Still, it's clear that in some cases Index access will be cheaper and in others Full scan should be preferred. This depends on how many rows (out of all) will be returned by the specified predicate, or it's selectivity:
if predicate will return a relatively small number of rows, say, less then 10% of total, then it seems valuable to pick those directly via Index. This is a typical case for Primary/Unique keys or queries like: I need address information for customer with internal number = XXX;
if predicate has no big impact on the selectivity, i.e. if 30% (or more) rows are returned, then it's cheaper to do a Full scan, 'cos sequential disk access will beat random and data will be delivered faster. All reports, covering big areas (like a month, or all customers) fall here;
if there's a need to obtain an ordered list of values and there's an index, then doing Index scan is the fastest option. This is a special case of #2, when you need report data ordered by some column;
if number of distinct values in the column is relatively small compared to a total number of values, then Index will be a good choice. This is a case called Loose Index Scan, and typical queries will be like: I need 20 most recent purchases for each of the top 5 categories by number of goods.

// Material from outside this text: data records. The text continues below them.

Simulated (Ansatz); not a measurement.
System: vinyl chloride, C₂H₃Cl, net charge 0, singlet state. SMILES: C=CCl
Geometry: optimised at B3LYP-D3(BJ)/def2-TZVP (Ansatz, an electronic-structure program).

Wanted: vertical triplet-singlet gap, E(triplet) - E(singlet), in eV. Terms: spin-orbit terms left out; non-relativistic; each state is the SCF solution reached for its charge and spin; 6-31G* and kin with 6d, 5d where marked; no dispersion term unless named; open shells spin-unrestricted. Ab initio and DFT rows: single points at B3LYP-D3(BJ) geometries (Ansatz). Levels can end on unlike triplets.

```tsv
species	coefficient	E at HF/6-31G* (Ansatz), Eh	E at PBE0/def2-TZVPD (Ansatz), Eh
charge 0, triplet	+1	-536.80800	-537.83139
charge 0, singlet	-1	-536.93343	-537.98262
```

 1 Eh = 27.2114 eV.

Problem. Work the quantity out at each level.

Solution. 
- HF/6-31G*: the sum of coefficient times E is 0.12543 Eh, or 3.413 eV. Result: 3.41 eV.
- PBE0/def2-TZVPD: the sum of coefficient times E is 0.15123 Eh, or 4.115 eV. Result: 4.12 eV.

How DB decides what to do, Index or Full scan? This is a runtime decision and it is based on the statistics, so make sure to keep those up to date. In fact, numbers provided above have no real life value, you have to evaluate each query independently.
All this is a very rough description of what happens. I would very much recommended to look into How PostgreSQL Planner Uses Statistics, this best what I've seen on the subject.
Adding indexes is often suggested here as a remedy for performance problems.
(I'm talking about reading & querying ONLY, we all know indexes can make writing slower).
I have tried this remedy many times, over many years, both on DB2 and MSSQL, and the result were invariably disappointing.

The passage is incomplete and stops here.